Schanuel's Conjecture Implies Transcendence of Pi to the power of Euler's Number/Lemma
Lemma
Let Schanuel's Conjecture be true.
Let $z_1 = \ln \ln \pi$, $z_2 = 1 + \ln \ln \pi$, $z_3 = \ln \pi$, $z_4 = e \ln \pi$, and $z_5 = i \pi$.
Then, $z_1$, $z_2$, $z_3$, $z_4$, and $z_5$ are linearly independent over the rational numbers $\Q$.
Proof
Assume the truth of Schanuel's Conjecture.
Now, we will prove that $z_1$ and $z_3$ are linearly independent over the rational numbers $\Q$.
Equivalently, they are linearly independent over the integers $\Z$.
Let $a, b \in \Z$ such that:
- $a z_1 + b z_3 = 0$
Substituting:
- $a \ln \ln \pi + b \ln \pi = 0$
Applying the exponential function to both sides:
- $\paren {\ln \pi}^a \pi^b = 1$
By Schanuel's Conjecture Implies Algebraic Independence of Pi and Log of Pi over the Rationals, the above equation only has solution when $a = b = 0$.
Thus, $z_1$ and $z_3$ are linearly independent over the rational numbers $\Q$.
Since $z_5$ is wholly imaginary, $z_1$, $z_3$, and $z_5$ are linearly independent over the rational numbers $\Q$.
By Schanuel's Conjecture, the extension field $\map \Q {z_1, z_3, z_5, e^{z_1}, e^{z_3}, e^{z_5} }$ has transcendence degree at least $3$ over the rational numbers $\Q$.

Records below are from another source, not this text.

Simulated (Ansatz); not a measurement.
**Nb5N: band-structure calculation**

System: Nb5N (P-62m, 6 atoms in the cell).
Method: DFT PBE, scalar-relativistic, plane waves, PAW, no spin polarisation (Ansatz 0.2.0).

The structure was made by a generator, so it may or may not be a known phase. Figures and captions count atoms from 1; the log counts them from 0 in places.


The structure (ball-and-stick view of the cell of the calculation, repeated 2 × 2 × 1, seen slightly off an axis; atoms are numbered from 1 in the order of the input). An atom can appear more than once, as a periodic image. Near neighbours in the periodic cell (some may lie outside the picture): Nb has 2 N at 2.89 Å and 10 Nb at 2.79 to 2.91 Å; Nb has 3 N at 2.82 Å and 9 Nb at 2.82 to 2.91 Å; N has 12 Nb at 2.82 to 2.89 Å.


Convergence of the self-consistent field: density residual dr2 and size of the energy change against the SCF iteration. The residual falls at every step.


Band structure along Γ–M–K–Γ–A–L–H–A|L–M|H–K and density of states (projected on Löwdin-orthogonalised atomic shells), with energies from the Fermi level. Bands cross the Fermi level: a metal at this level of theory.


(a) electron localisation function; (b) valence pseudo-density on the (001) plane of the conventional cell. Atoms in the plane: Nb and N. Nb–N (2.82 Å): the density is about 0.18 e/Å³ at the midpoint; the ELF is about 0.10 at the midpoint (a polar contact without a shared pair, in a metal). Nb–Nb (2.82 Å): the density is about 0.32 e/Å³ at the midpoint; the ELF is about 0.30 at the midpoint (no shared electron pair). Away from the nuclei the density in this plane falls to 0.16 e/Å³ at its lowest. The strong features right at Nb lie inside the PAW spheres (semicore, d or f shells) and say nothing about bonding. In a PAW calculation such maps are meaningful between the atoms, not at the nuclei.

That is, the extension field $\map \Q {\ln \ln \pi, \ln \pi, i \pi, \ln \pi, \pi, e^{i \pi} }$ has transcendence degree at least $3$ over $\Q$.
However, by Euler's Identity, $e^{i \pi} = -1$ is algebraic.
Also, $\pi$ and $i \pi$ are not algebraically independent over $\Q$.
Therefore, $\ln \ln \pi$, $\ln \pi$, and $i \pi$ must be algebraically independent over $\Q$.
That is, $z_1$, $z_3$, and $z_5$ must be algebraically independent over rational numbers $\Q$.
It follows that $z_1$, $z_3$, $z_5$, and $1$ are linearly independent over the rational numbers $\Q$.
By Schanuel's Conjecture, the extension field $\map \Q {z_1, z_3, z_5, 1, e^{z_1}, e^{z_3}, e^{z_5}, e}$ has transcendence degree at least $4$ over the rational numbers $\Q$.
That is, the extension field $\map \Q {\ln \ln \pi, \ln \pi, i \pi, 1, \ln \pi, \pi, e^{i \pi}, e}$ has transcendence degree at least $4$ over $\Q$.
However, $1$ is algebraic.
Moreover, by Euler's Identity, $e^{i \pi} = -1$ is algebraic.
Also, $\pi$ and $i \pi$ are not algebraically independent over $\Q$.
Therefore, $\ln \ln \pi$, $\ln \pi$, $i \pi$, and $e$ must be algebraically independent over $\Q$.
That is, $z_1$, $z_3$, $z_5$, and $e$ must be algebraically independent over rational numbers $\Q$.
It follows that $z_1$, $z_3$, $e z_3$, and $z_5$ must be algebraically independent over rational numbers $\Q$.
That is, $z_1$, $z_3$, $z_4$, and $z_5$ must be algebraically independent over $\Q$.
Therefore, $z_1$, $1$, $z_3$, $z_4$, and $z_5$ must be linearly independent over $\Q$.
Hence, $z_1$, $1 + z_1$, $z_3$, $z_4$, and $z_5$ must be linearly independent over $\Q$.
That is, if Schanuel's Conjecture holds, then $z_1$, $z_2$, $z_3$, $z_4$, and $z_5$ are linearly independent over the rational numbers $\Q$.
$\Box$